If Pokemon cards are good for you when you are young, are Magic the Gathering cards good for you when you older ? :D


To paraphrase Arthur C. Clarke: Any sufficiently advanced card game is indistinguishable from Magic.


And then after a while the Magic players start playing poker.


Meh, I thought this would be about toys like Lego. The ultimate dumb toy that makes smart. I mean dumb in a sense that the normal lego stones(?) are simple things but with imagination you can build anything with them.


Just because it hasn't got a microcontroller in it doesn't make it dumb, IMHO.


It's hard with my limited language skills. I rather meant the roughness. For example the older modular lego sets where you had lots of similar bricks (=dumb). Not complex parts (= not dumb). Like a clay brick versus a door. Ok, that's a bad analogy but it might give a better idea.

Maybe I just have the wrong thing in my mind for the word "dumb" though, I am not sure.

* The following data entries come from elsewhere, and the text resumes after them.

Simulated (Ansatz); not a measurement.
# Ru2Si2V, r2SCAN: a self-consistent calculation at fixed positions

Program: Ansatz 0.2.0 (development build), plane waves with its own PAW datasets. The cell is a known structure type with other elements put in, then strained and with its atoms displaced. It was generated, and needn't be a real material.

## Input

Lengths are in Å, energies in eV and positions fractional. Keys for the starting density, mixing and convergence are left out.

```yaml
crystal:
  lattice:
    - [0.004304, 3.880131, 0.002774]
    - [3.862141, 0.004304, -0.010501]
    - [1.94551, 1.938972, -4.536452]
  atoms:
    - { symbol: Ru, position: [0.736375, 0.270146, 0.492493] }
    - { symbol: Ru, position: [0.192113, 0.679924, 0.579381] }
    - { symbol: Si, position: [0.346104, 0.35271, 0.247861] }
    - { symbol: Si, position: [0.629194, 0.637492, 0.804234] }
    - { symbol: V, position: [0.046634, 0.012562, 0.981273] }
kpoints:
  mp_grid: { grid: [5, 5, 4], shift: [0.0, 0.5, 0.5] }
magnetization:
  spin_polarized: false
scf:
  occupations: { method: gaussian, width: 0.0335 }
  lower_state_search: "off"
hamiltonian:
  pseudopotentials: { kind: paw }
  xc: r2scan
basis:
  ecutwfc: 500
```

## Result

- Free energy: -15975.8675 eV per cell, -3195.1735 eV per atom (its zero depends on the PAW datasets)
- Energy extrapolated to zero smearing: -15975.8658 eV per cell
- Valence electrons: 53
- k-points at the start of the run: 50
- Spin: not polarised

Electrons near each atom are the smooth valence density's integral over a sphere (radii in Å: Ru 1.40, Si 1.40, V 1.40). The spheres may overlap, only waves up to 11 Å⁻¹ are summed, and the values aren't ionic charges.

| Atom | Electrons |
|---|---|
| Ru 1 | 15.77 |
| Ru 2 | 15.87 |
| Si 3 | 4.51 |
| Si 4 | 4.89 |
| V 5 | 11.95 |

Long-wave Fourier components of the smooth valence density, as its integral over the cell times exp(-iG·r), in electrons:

Isn't this just a parent-targeted rip-off of Everything Bad Is Good for You: How Today's Popular Culture Is Actually Making Us Smarter?

http://en.wikipedia.org/wiki/Everything_Bad_Is_Good_for_You


Very very interesting. We've been fighting our daughter's fascination with Webkins, but it's quite similar when I look at it from the perspective of Pokemon cards in the article.